# Category Archives: Methods of Data Collection

## Most Americans favor…

While watching a well-known TV news channel the other day, a report came on about student reactions to the enhanced security procedures at U. S. airports. The correspondent indicated that students are split right down the middle, 50-50 on the use of full-body airport scanners. Fifty percent favor, fifty percent oppose. I was curious what data there were to support this contention. The correspondent stated that half the students he talked to were in favor, half opposed. He then proceeded to present the results of his sample, which appeared to be N = 2, one student in favor, one student opposed. But he went on, according to another poll, most Americans favor the full-body scanners. Now “most” is a most ambiguous word in my mind. By definition, most simply means the majority, but if asked to attach a number to the word “most,” I tend to think about 80%. So I concluded that about 80% of Americans favor the new scanning procedure. But just to be sure, I looked up the poll that was being cited here. ( http://www.washingtonpost.com/wp-srv/politics/polls/postpoll_11222010.html?hpid=topnews)
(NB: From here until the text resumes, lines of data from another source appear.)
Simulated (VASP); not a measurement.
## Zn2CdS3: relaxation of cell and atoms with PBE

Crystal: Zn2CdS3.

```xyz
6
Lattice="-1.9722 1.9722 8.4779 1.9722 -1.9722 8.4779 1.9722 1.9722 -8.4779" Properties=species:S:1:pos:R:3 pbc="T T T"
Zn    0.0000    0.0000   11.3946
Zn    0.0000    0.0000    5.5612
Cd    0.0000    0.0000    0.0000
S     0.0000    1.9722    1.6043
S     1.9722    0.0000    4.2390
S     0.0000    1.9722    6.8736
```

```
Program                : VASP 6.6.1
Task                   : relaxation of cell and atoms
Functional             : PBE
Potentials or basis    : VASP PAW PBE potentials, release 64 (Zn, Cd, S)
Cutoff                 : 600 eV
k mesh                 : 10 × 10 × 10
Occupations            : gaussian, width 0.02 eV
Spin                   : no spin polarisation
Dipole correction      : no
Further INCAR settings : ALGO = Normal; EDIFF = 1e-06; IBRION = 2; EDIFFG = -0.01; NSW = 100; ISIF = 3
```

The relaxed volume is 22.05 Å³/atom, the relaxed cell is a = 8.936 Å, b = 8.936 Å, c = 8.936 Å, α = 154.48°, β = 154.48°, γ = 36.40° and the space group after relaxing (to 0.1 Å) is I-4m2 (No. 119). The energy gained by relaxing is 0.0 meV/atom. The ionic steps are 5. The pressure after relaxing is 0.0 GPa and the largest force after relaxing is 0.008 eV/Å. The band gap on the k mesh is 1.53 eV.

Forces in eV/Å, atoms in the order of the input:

The poll indicated it was based on a random sample of 514 adults who were called either on their land line or cell phones. Now a random sample is one in which each member of a a population has an equal chance of being included in the sample. But I for one, have no chance of being included in this sample; I never respond to telephone polls, sometimes quite ungraciously. So the question arises, how many calls were made to obtain 514 responses? And how would those who declined to participate in this poll have responded?

The poll results indicate that if we consider only those people who “strongly support” the new body scanners, then 37% of the sample responded favorably. Twenty-seven percent were somewhat in favor, for a total of 64% responding that they support the scanning, either strongly or somewhat. But only 48% responded in a favorable way to the enhanced hand searches. And it also seems reasonable to expect that those who fly infrequently or not at all (53% of the respondents in the survey) may differ in their beliefs from those who fly frequently. We might also expect differences related to age of respondents, but we can’t tell from the results of the poll.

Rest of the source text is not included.